Arrays for Intelligent People Part 1

APIs
Typography
  • Smaller Small Medium Big Bigger
  • Default Helvetica Segoe Georgia Times

I like arrays. I always have. I don’t use them as often as I once did because RPG III and RPG IV have better ways of doing some of the things I used to do with arrays (like concatenation and substringing) and because DDS doesn’t support them. Even so, arrays are handy and are far from obsolete.

RPG of any flavor is a good language for working with one-dimensional arrays. One line of RPG is sometimes enough to accomplish a task that would require a loop in other languages.

In this article, I explain how to define arrays and discuss what operations you can do with arrays in RPG. I’ll cover two methods—the “new” method, used in RPG IV, and the “old” method, used in RPG II and RPG III. I’ll use RPG IV for my examples, however, since RPG IV has several features that RPG III doesn’t have (and never will have).

In a future article, I’ll discuss some of the ways you can put arrays to work, no matter what language you use.

Arrays Can Hold More than One Value

By default, a variable can hold only one value at a time. Such a variable is called a scalar variable. Storing a new value in a scalar variable wipes out the previous value.

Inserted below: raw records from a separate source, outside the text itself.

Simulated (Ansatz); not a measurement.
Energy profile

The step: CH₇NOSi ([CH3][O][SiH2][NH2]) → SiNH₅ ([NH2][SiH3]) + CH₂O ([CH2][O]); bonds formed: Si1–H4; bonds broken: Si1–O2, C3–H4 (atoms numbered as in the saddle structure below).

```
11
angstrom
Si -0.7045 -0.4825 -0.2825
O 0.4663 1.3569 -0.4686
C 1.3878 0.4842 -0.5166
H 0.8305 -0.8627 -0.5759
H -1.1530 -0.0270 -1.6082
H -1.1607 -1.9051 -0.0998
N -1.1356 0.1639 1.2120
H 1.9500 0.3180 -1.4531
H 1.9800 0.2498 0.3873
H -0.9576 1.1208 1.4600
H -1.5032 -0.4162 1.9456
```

An array variable can hold a list of values of the same data type and size. The values are distinguished by ordinal position within the list. That is, I can talk about the first value, or the fourth value, or the last value in the list. Each value in the list is called an element of the array and behaves like a scalar variable. The numeric value that indicates the element to be referenced is called an index or a subscript.

Many variables besides arrays can hold more than one value; these variables include tables, records, and data structures.

Tables differ from arrays in several ways: tables are not subscripted, table names always begin with the letters TAB, and an entire table may not be referenced in one

operation. (A table name references only the element last retrieved with a lookup operation.)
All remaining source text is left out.